December 2007

Monthly Archive

Chicken Killer Barley Wine Ale

Posted by on 20 Dec 2007 | Tagged as: Beer Reviews, Gulp Alert!, Holy Beer Contenders

With a name like “Chicken Killer” you know I’m going to be messed up by the time this bottle is empty.

Popping the top, I smell a sweet infusion of hops and barley, nice but not overpowering.

First sip turned into a first series of gulps and I struggled to stop the reptilian portion of my brain from downing the entire bottle. Yes, my friends, the Gulp Alert is being sounded on this one.

This brew is thick, smooth, sweet and oozes flavor like syrup. The alcohol is so prevalent you can taste it, giving the ale a crystalline quality that delivers the barley like a 5 star dish garnished with energized hops. A third the way through the bottle I’m already feeling a good buzz and I’m starting to sweat. I’m also getting nervous about what I’m going to write.

Alcohol-influenced writing is usually less than coherent. And here, two-thirds the way though the bottle, that is what I’m feeling. Less than coherent.

I lean far back in my squeaky red chair. I put my hands behind my head, close my eyes. The brew is almost gone. My ears are ringing and my teeth feel soft and wiggly. Reaching out I pick up the big brown bottle, take a slow sip, and savor. Ten percent alcohol, and the bottle holds 1 pint & 6 ounces.

Not only do I hereby proclaim this a Groovy Brew, and not only do I bestow upon it an amazingly high 8.8 on the Holy Grail Scale, I also vote Sante Fe Brewing Company’s Chicken Killer Barley Wine Ale as the brew most likely to also be used as rocket fuel.

Lagunitas Cappuccino Stout

Posted by on 17 Dec 2007 | Tagged as: Beer Reviews, Holy Beer Contenders

This limited release beer is as totally over the top as you’d expect from Lagunitas Brewing Company.

Imagine going to Starbucks and ordering a beer.

This would be it. Cappuccino Stout.

I drank two of these without writing a single word. I didn’t want to be bothered. The brew demanded all my attention.

This beer is for someone who drinks black strong coffee straight up. No cream. No sugar.

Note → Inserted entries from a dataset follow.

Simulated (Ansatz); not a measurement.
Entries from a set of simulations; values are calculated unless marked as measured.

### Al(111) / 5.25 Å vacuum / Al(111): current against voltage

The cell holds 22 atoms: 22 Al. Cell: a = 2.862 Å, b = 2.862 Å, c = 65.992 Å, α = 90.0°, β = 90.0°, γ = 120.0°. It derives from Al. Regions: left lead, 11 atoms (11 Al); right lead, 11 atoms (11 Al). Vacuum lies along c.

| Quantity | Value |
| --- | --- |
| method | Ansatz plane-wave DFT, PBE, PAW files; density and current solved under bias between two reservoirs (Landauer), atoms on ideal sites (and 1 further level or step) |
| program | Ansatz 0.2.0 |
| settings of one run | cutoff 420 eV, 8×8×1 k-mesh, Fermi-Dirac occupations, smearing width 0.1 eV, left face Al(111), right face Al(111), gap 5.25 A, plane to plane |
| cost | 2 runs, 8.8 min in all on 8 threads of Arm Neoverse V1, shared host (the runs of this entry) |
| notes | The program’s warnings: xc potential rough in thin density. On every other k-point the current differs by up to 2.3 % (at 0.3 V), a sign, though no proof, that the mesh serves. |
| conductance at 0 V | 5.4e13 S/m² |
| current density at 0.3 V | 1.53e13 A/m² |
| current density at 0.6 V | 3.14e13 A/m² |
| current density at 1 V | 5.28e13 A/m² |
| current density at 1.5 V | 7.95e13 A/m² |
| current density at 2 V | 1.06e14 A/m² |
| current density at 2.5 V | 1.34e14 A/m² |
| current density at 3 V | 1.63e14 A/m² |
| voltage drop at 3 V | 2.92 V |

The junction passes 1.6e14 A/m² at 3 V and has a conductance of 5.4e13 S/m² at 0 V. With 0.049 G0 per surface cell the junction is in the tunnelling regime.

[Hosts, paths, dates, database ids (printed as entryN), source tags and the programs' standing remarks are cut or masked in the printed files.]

This beer is for someone who has turned so jaded that everything tastes the same and has blended into a grey muck, and life has turned dim, and all pretty women look like hard plastic. It’s for someone who can’t stand to turn on a radio because the entire spectrum makes you gag. You want to smash cell phones, you want to wreck your car on purpose, you want to set fire to a bank.

This beer is for you.

It will realign your Universe, reset your brain, and help you regain your love of humanity. This beer will pull you back from the brink. This beer will help you breathe.

This beer will help you create.

This beer will give you the urge to put on big heavy boots and stomp around in the mud, laughing hysterically, and roll around on the floor with a puppy.

This beer just might save your life.

I hereby proclaim it a Groovy Brew and rate it 8.1 on the Holy Grail Scale. Get it while you can, it’s seasonal, and it’s disappearing fast.

Sisyphus 2007

Posted by on 06 Dec 2007 | Tagged as: Beer Reviews, Gulp Alert!, Holy Beer Contenders

This beer is gone.

This is a grade A prime gulp alert beer. I couldn’t help myself. I swilled this dark treasure down faster than a thirsty football goon sucks a sports drink.

Sisyphus 2007 is a Barleywine Style Ale, brewed with a dark concoction of malts and hops that causes the palate to bypass all reason and short circuit the moderation center of the brain. In scientific terms, this ale swiftly accelerates a human foot into direct and sudden collision with the gluteus maximus.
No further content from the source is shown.